The zombie idea: unifying the Broadcasting Act and the Telecommunications Act

You cannot kill this idea except by whacking it on the head. It is the notion, oft repeated, that what is needed in Canada is some kind of merger between the Broadcasting Act and the Telecom Act. I have heard it from Konrad von Finckenstein, former Chairman of the CRTC, Peter Grant, the leading broadcast lawyer in the country, and now my friend and colleague Michael Geist, Canada’s leading academic on communications issues.

When such eminent people hold to an idea that I think is palpably wrong, you have to question your reasoning. So here it is.

The essence of the Broadcasting Act is a scheme of discriminations in favour of Canadian broadcasting signals; the essence of the Telecommunications Act is a scheme of controlling the market power of large carriers. Broadcasting Act: discriminate; Telecommunications Act: no unjust or undue discriminations.

How are these two antithetical ideas to be reconciled?

 My point is that unifying the Acts is superfluous if it is intended to maintain the status quo, and, if not intended to maintain the status quo,  is a scheme for the subordination of one over the other, to be carried out surreptitiously by legislative drafting and subsequent administration.

The Telecom Act has nine objectives, reasonably balanced between economic and social objectives. The Broadcasting Act has more objectives than there are letters in the Roman alphabet, when the subclauses are included in the count.

If we speak Internet language for a moment, the Telecom Act concerns itself with competition and control of market power in layers one through six of the OSI model. The Broadcasting Act concerns itself with the applications layer, layer 7, and the favoured application is Canadian programming.

I also think that, if the two acts were united, it would accomplish by stealth what would not be tolerated by an open political discussion, namely, the subordination of the Internet to the Broadcasting Act and regulation of Internet content by the CRTC. (I do not for a minute believe that the content of the Internet is properly the domain of the Broadcasting Act under current legislation, but changing the legislation is a way to realize such a policy without much public attention).

I would go further. Having the administration of  the Broadcasting and the Telecom Acts under one roof is thought by many to be sensible idea; I think it has proven to be a bad one. The government separated telecoms and broadcasting policy advice to cabinet decades ago when Heritage and Industry split broadcasting and telecoms; why is the regulation of telecoms still under the same roof as broadcasting in the CRTC?
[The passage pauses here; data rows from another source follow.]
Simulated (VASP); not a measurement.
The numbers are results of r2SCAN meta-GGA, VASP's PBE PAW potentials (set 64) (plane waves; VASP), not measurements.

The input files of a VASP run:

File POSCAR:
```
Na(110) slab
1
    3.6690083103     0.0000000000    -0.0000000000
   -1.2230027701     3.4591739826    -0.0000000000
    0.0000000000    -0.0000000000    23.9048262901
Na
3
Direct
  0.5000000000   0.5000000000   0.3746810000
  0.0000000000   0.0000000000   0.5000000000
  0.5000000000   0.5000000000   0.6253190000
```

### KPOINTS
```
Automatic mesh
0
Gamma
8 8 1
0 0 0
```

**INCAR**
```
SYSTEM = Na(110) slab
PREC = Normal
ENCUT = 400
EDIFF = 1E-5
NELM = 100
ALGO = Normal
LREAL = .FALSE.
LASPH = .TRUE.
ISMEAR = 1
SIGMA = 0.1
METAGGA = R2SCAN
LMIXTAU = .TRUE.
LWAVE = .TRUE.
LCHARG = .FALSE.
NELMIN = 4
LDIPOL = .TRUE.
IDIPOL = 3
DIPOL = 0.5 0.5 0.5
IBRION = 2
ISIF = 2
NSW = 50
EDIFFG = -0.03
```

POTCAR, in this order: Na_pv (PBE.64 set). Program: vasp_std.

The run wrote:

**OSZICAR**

Broadcasting issues prevail in terms of time absorbed by Commissioners and staff. I have seen 40 minute debates in Commission about preventing competition between two radio stations, one in St. Ephrème de Câlisse and the other in Ste.Clothidle de Ciboire, according to three milli-volt energy contours, with 40 broadcasting staff in the room. Then, the issue decided, we would have a ten minute discussion of a half-billion dollar issue in telecoms, with at most 15 telecom staff in attendance.

Broadcasting backgrounds prevail in terms of the selection of CRTC commissioners, who are chosen by the Minister of Heritage, who is responsible for culture. Commissioners tend to be from the worlds of journalism, writing, broadcasting, and advertizing. For many it takes at least a year to become roughly conversant with telecoms, and for some they never quite fully understand that the Telecoms Act is about controlling market power, and not unleashing regulated entities so they can unleash their market power on the Canadian public.

 

I can do no better than to cite my colleague Mr. Philip Palmer on the net effects of combining telecoms and broadcasting in one agency:

There is nothing in the nearly 40 years of decisions made by the CRTC since its assumption of jurisdiction over telecommunications regulation to suggest that it has been capable of providing the focus or expertise that is necessary to create consistent policies and decision making in the domain of telecommunications. Instead, the energies of the Commission have been eaten up by an endless focus on keeping the broadcasting system alive and taxing the participants in the broadcasting market to fund Canadian production. None of this is redolent of a specialised regulator with a clear focus on the needs of the telecommunications sector or – more especially – its customers.

The attempt to combine in one statute a scheme of pro-discrimination for a specialized class of Canadian signals with a scheme of non-discrimination among all signals is radically incoherent. It is akin to trying to combine Islam and Christianity in one structure. It cannot be done, it cannot be made to be done, it is not conducive to the public good that it be done, and it will fail.

I wonder why the idea keeps being raised. It joins regulating the Internet as broadcasting as one of the dumbest public policy ideas ever, and richly deserving a spike through its heart. I have the spike.